Wednesday, November 22, 2023

Circuit clarifies rules for religious discrimination cases

Inmates have rights, too. This one claims jail officials at Green Haven Correctional Facility prevented him from attending religious services in violation of the Free Exercise Clause of the First Amendment. The district court dismissed his case, holding that the services denial did not substantially burden his religious practices. The Court of Appeals reverses and  plaintiff can proceed with his case.

The case is Wiggins v. Griffin, issued on November 20. While plaintiff complained to jail employees that he had not been able to attend religious services ever since they relocated him to a different part of the jail, no one took action to fix the problem. While the district court thought plaintiff's inability to attend these bible study classes was de minimis in that he only occasionally missed the religious services, the Court of Appeals (Kearse and Menashi) disagrees, noting that it has held in the past that preventing a prisoner from engaging in congregational prayer constitutes a substantial burden on the prisoner's religious exercise. 

The Court notes that the Second Circuit has never determined whether the "substantial burden" test survived the Supreme Court's ruling in Employment Division v. Smith (1990), which said that governmental practices that incidentally burden religious practices do not violate the Free Exercise Clause if the practices are generally applicable to everyone, not just the religious practitioner. So we have a 33 year mystery. But the Court of Appeals does not answer that question in this case because the government concedes that the burden on plaintiff's rights was substantial. 

The Court also holds for the first time that plaintiffs in these cases must show the governmental defendants were deliberately indifferent to their religious rights. This state-of-mind test applies in other Circuits, and now it applies in the Second Circuit. Negligence will not win a case like this. Nor must the plaintiff show the defendants outright intended to violate their rights. Deliberate indifference is a middle-ground test, which plaintiff satisfies here since it appears jail officials ignored his complaints that he was not able to attend religious services.

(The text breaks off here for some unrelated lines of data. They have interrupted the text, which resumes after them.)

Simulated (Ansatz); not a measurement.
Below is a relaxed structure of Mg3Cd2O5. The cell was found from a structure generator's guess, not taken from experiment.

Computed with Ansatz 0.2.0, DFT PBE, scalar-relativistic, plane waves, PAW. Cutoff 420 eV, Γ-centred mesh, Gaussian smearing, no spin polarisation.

Interesting concurrence by Judge Menashi, who says that plaintiffs in these cases should not be required to show they were substantially burdened in their religious practices, and that any burden violates the Free Exercise Clause. He reaches this opinion based on language in Supreme Court religion cases, including Smith, which seemed to have dispensed with that requirement. Yet, courts still apply that requirement. He advises that in a future case, the Second Circuit should rule that plaintiffs need only show a burden on their religious practices, not a substantial burden. "Three decades is too long for federal judges to be telling litigants which of their religious beliefs are 'unimportant.'"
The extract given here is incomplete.